At the inception of the SDJV, the lack of understanding about population delineation was seen as one of the highest priority topics for future work; this priority was confirmed during a 2010 review of program direction. Identifying links among breeding, molting, staging, and wintering areas will help improve the design of monitoring surveys and interpretation of trends, and more effectively direct management actions.
In brief, the priorities of the SDJV over the next three-year period are to: 1) complete the satellite telemetry study of the three species of scoters as well as Long-tailed Ducks in the Atlantic and Great Lakes region; 2) continue to develop survey techniques for effective monitoring, and 3) develop a focused plan for the general research program that will facilitate decision-making by conservation managers.

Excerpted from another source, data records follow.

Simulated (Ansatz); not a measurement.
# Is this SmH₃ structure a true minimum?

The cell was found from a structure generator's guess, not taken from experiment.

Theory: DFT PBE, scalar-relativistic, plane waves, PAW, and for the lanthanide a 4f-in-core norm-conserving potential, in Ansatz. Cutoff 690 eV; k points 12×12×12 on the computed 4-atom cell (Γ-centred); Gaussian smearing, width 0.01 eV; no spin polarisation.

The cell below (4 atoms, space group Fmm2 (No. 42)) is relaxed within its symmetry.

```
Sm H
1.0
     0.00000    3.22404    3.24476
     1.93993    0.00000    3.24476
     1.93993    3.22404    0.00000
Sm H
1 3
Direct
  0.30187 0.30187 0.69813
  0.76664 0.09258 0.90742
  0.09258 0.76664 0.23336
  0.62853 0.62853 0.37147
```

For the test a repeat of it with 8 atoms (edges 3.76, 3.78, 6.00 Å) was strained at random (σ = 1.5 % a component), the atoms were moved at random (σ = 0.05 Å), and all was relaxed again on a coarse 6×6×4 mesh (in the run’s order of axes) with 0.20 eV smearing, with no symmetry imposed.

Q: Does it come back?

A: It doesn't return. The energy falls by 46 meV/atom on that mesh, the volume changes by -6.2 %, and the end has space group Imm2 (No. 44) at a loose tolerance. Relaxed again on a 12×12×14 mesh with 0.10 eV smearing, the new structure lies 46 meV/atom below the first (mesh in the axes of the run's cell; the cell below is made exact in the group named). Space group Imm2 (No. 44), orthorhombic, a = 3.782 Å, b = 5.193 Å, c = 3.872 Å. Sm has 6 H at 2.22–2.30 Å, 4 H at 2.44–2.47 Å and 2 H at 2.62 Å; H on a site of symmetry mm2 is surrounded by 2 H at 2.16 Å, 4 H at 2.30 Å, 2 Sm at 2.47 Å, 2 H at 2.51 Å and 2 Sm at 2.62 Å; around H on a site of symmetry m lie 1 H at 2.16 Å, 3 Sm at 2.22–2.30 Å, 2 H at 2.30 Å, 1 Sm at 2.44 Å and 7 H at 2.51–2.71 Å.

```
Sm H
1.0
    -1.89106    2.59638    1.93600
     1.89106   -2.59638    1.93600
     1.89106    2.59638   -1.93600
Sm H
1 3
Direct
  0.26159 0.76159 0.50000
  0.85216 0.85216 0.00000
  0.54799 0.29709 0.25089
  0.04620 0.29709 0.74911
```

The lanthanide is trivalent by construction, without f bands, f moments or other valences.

Finally, the 2010 strategic planning exercise confirmed as an important theme the potential effects of climate change on sea ducks and the habitats they use. As described previously, climate change has the potential to alter the seasonal distribution of sea ducks, their foods, habitats and breeding chronology, but because relatively little is known about sea duck distributions, habitat use, and ecology, it is difficult to predict the effects of climate-induced alterations to the environment. The ability to detect changes in sea duck distribution will depend on monitoring programs implemented at the appropriate scale; understanding effects on habitat relies on identification and characterization of important areas for sea ducks; and estimation of effects on survival and production depends on research carefully linked to measures of environmental variables.